New User Question - Can you use character variables in the data/model blocks?

Dear All,

I am a new user of STAN (today), and can confirm the new user material, online examples and R code provided are excellent, and have allowed me to fit and assess models on day 1.

I have a query, and my apologies if this message is poorly structured or overly naive.

I wish to fit complex non-linear mixed effect meta-analysis type models that I current fit using SAS PROC MCMC. In the toy example code below, I am looking to fit a very simple model, where we read in a “drugnum” variable (as integer) in the Data Block, which is either 0 or 1 in the dataset (representing the drug treatment (yes/no). In the Model Block, we then use an IF statement to define the model (“mymod”) differently depending on this variable. This works (great!), however I would need to read in a different variable, say “DrugName” which contains “Placebo”, “Drug 1”, “Drug 2” etc., and then have code in the Model Block such as:

if (DrugName[n] == “Placebo”) mymod = myint ;
if (DrugName[n] == “Drug 1”) mymod = myint + drugeff ;

Is it possible to read in character strings like this in the Data Block, and use them in the Model Block?

I appreciate this may be slow computation wise, but I have over 40 drugs, and many parts to the “mymod” computation, and hence trying to do this with (integer) flag variables for each drug would not be feasible.

I hope this is sufficiently clear and concise, and look forward to any suggestions.

Best wishes


data {  
int  N; 
real y[N];
real myse[N]; 
int drugnum[N];

model {
  real mymod;
  myint   ~ normal(0, 100); 
  drugeff ~ normal(0, 100); 
  for (n in 1:N) { 
   if (drugnum[n] == 0) mymod  = baseline[n]  + myint  ;
   if (drugnum[n] == 1) mymod  = baseline[n]  + myint + drugeff  ;
    y[n] ~ normal(  mymod, myse[n]);

Data looks like:

y, myse, drugnum, drugname
8, 1, 0, “Placebo”
9, 1, 1, “Drug 1”

No. According to reference guide

Arguments for built-in and user-defined functions and local variables are required to be basic data types, meaning an unconstrained primitive, vector, or matrix type or an array of such.

1 Like

You have to handle the drug names in R and only pass ID numbers to Stan.
You should probably declare drugeff as an array and then do

  for (n in 1:N) { 
   if (drugnum[n] == 0) mymod  = baseline[n]  + myint  ;
   if (drugnum[n] != 0) mymod  = baseline[n]  + myint + drugeff[drugnum[n]]  ;
    y[n] ~ normal(  mymod, myse[n]);

Thanks to Yizhang and Nhuurre for their clear replies. I am surprised, and thought I was would have been able to have characters as elements of the vectors/matrices.

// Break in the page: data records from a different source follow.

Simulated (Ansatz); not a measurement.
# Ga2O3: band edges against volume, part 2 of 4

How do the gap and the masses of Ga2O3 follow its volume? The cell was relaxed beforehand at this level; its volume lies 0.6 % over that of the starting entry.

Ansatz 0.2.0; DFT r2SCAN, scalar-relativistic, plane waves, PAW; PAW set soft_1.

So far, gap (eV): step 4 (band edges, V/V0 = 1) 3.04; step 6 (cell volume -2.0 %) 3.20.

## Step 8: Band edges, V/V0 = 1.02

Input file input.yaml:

As a note to the developers, this is a very big limitation for me, since my models are around 2 pages long, with code like:

If drugclass = “SU” and Drug in (“Glipizide”, “Glimepiride”, “Gliclazide”) then drug1eff = parmx…
If drugclass2 = “GLP1” and Drug2 in (“Exenatide”, “Lixisenatide”) then drug2eff = parmy…

This is much more readable (less prone to errors) compared with:

If drugclass = 4 and Drug in (2, 23, 37) then …
If drugclass = 6 and Drug in (7, 16) then …

Clearly possible, but I struggle to understand why this limitation is there, given there is no such restriction in PROC MCMC (is C in SAS so different to C++ for STAN?)

Thanks again!

Stan doesn’t have in operator either. If you really want to write Glimeazide instead of 7 you can always do

transformed data {
  int GLIMEAZIDE = 7;

or maybe pass the identifier as data.

1 Like

Thank you…perhaps this may be a work-around - I will give it a go.

For the linear parts of your model, construct a model matrix outside of Stan and make sure you have the labeling straight there. Then you can pass the model matrix into Stan and your code will likely get much shorter.

Thank you for replying…unfortunately the need to refer to the drug names is in a part of the model with non-linear functions of the parameters, and hence I cannot code this outside. I wonder if others have found this restriction equally limiting - for my modelling work, I need IF THEN type code for the (non-linear) models I fit, allowing different parts of the model to refer to different drugs (like here) or different endpoints (e.g. SBP, DBP, weight etc.) and hence making code ‘readable’ (i.e. not integers to define what is what) is pretty important.